The supposed solution to the tedium of mob grinding was the implementation of huge numbers of quests. The best example of this, of course, is World of Warcraft. Every new zone or town has one or more “hubs” with merchants and quest givers. The quests then cause you to move about the zone doing this or that task, killing X of Y mob, gathering A of B items, and the like. The idea was to give players a story and a reason behind all of their actions, rather than just running from place to place killing every mobbie they saw.

EDIT: The discussion of this original post inspired me to rework it, add to it, and publish it as a huge article on Bright Hub. I invite you to check it out here:

New Grind, Just like the Old Grind: Quest Heavy Advancement

Your comments inspired me to examine the issue in even more detail. I hope the new article will inspire even more analysis from the readership.

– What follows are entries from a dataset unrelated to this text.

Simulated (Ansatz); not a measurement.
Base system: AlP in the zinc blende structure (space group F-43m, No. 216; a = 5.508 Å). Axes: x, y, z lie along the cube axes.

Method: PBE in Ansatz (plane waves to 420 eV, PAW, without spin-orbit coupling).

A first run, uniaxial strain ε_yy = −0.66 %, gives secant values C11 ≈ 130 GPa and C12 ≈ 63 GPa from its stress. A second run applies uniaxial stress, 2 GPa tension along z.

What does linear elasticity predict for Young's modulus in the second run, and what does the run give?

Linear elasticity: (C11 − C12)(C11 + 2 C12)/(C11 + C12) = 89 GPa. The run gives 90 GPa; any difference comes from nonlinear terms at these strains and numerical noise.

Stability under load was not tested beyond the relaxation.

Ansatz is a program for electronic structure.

67 comments to Quests: Now With More Grind

  • I think, for me, it is not the grinding so much that is horrible. It is the fact that the games are gearing more towards solo play. This takes away the entire point of playing an MMO. Why play an MMO that is like a single player RPG? I could just go play Zelda on the Wii.

  • Y’know, I’m all for making MMOs be unique games with social potential, but I’m often a solo player. I play these games because I like the mechanics and setting. I play offline solo games for much the same reason. MMOs can be many things to many people, and should be designed as such.

    Just as an example, Bioware is top notch in single player RPGs. They are dipping their toes into MMO design. I’m interested in the worlds they will be crafting, but not necessarily in playing them purely as multiplayer beasties. To me, one of the great things about an MMO is that it can be both a multiplayer and solo game.

    That said, I do think that Bioware’s SWTOR would probably be better off as a single player game. *shrug*

  • Longasc

    Game design went from one extreme to another. In EQ, not grouping was outright silly. In WoW, grouping outside of instances is silly. The ability to explore the world alone and do at least some quests, fight some monsters is important to me. This is why I usually pick chars that can do that.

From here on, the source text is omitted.